First-half data from Lazard show that the number of board seats won by activists so far this year rose 6 percent to 86 seats. That comes as U.S. activist campaign volume plunged 40 percent. How can this be? For one, more than one-third of those seats were won by just two activist hedge funds: Starboard Value and Elliott Management. Another reason: more and more, activists are targeting more board seats through long slates, resulting in fewer campaigns waged and more seats won.
As for the rest of the world, recent market volatility and ongoing economic uncertainty did not seem to spook activists outside of the U.S. Only halfway through the year, and Japan has already matched its 2019 record total of activist campaigns. Activists are also doubling down in Europe, with activist activity up 28%.

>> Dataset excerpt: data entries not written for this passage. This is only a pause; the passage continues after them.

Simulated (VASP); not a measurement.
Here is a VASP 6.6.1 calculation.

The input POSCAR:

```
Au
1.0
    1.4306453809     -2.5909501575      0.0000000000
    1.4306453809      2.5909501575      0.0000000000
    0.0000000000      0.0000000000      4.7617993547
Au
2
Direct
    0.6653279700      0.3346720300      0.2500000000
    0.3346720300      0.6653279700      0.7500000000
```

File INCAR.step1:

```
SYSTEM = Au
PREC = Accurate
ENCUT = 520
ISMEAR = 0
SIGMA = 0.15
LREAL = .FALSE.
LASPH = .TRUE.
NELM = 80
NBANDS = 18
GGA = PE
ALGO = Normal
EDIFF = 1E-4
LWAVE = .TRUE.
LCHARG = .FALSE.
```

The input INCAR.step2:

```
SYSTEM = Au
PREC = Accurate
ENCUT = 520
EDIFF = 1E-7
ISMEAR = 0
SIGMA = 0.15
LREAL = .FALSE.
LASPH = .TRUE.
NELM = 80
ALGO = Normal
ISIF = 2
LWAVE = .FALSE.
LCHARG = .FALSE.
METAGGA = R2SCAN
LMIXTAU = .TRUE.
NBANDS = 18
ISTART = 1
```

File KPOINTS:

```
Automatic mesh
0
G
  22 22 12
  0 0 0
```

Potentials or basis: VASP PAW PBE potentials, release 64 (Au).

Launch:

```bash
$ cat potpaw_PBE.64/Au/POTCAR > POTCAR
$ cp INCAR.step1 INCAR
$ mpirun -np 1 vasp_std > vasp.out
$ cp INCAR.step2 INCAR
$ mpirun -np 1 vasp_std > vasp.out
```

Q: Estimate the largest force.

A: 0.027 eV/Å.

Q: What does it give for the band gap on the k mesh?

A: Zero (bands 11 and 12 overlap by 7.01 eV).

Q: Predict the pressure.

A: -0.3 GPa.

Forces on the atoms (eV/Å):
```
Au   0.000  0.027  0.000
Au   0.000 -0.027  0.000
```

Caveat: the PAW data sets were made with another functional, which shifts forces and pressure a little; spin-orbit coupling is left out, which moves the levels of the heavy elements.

In other news, one of the most significant activist-related proposals to hit the news in the last year arrived early in the week, after the SEC proposed increasing the reporting threshold for 13F filings from $100 million to $3.5 billion, a move that would allow about 90% of asset managers to keep their holdings private. While the SEC advocates that changing the threshold would alleviate compliance costs for small managers – at $30,000 per year, a tidy sum for some and chump change for others – the anonymity afforded to these companies would hurt the market, the Financial Times’ Lex column argues. Lex recommends the SEC shorten the 45-day 13F filing window instead.
Finally, Peter Eavis in the New York Times asks why companies don’t tie executive compensation to diversity targets. With many corporations announcing new hiring initiatives in the wake of the Black Lives Matter movement, he writes, including diversity targets in executive compensation plans could help turn these plans into actions with tangible results.